The Square Circuit

Academia, parenthood, living in a bankrupt city, and what I read in the process.

Tuesday, August 02, 2005

teaching composition

zp asks,

"If I were interested in applying to teach first year composition in the Pittsburgh area, say, next fall, where would I find the jobs advertised? I don't know if I'm qualified, but if I applied through the proper channels, I guess I'd find out."

That's a good question. I've hunted down adjunct teaching gigs in several cities, and it generally works the same way: just call the department in question. Rarely are the positions advertised, unless they're at Yale or something when they'll put an ad in the CHRONICLE OF HIGHER ED because they know that people would move across the country to pick up a class there. In a city like Pittsburgh, though, the best policy is to call the department.

On the bright side, there are so many schools in the area that one can generally find work. Carlow, Point Park, Waynesburg, Duquesne, CCAC, Cal UP, sometimes IUP, Washington and Jefferson, Geneva, LaRoche, Clarion all use adjuncts. However, those jobs pay poorly--about $2000/class is a ceiling. CMU and Pitt use adjuncts, as well, and pay much better, but they generally stick to their own graduate students and alums.
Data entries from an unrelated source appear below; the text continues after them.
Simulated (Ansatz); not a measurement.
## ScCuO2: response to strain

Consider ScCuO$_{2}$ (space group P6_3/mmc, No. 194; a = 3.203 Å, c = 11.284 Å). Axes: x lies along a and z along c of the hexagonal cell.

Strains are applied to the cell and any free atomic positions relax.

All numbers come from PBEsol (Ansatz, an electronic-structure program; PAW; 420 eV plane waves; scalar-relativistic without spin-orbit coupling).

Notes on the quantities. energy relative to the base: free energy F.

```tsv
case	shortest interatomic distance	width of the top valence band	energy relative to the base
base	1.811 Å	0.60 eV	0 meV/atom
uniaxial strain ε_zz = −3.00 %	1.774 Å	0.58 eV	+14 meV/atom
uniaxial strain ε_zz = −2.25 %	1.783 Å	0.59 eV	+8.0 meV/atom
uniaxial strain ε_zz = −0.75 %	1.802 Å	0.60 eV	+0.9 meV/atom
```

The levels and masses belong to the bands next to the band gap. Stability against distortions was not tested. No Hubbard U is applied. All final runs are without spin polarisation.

The required qualifications differ, but generally a candidate needs a master's in a relevant field (English, composition, or an MFA in writing) and some teaching experience at the college level. Sometimes when schools are particularly hard up they'll loosen those strictures slightly, but that's pretty much the baseline. Research, a hot dissertation, a published novel, a friendship with Terry Eagleton, all of those things that'll get you a second look for a tenure-track job, they don't matter. I'd take someone with four semesters experience teaching a 4-4 load of gut comp and a good rec from their department chair over an academic superstar any day.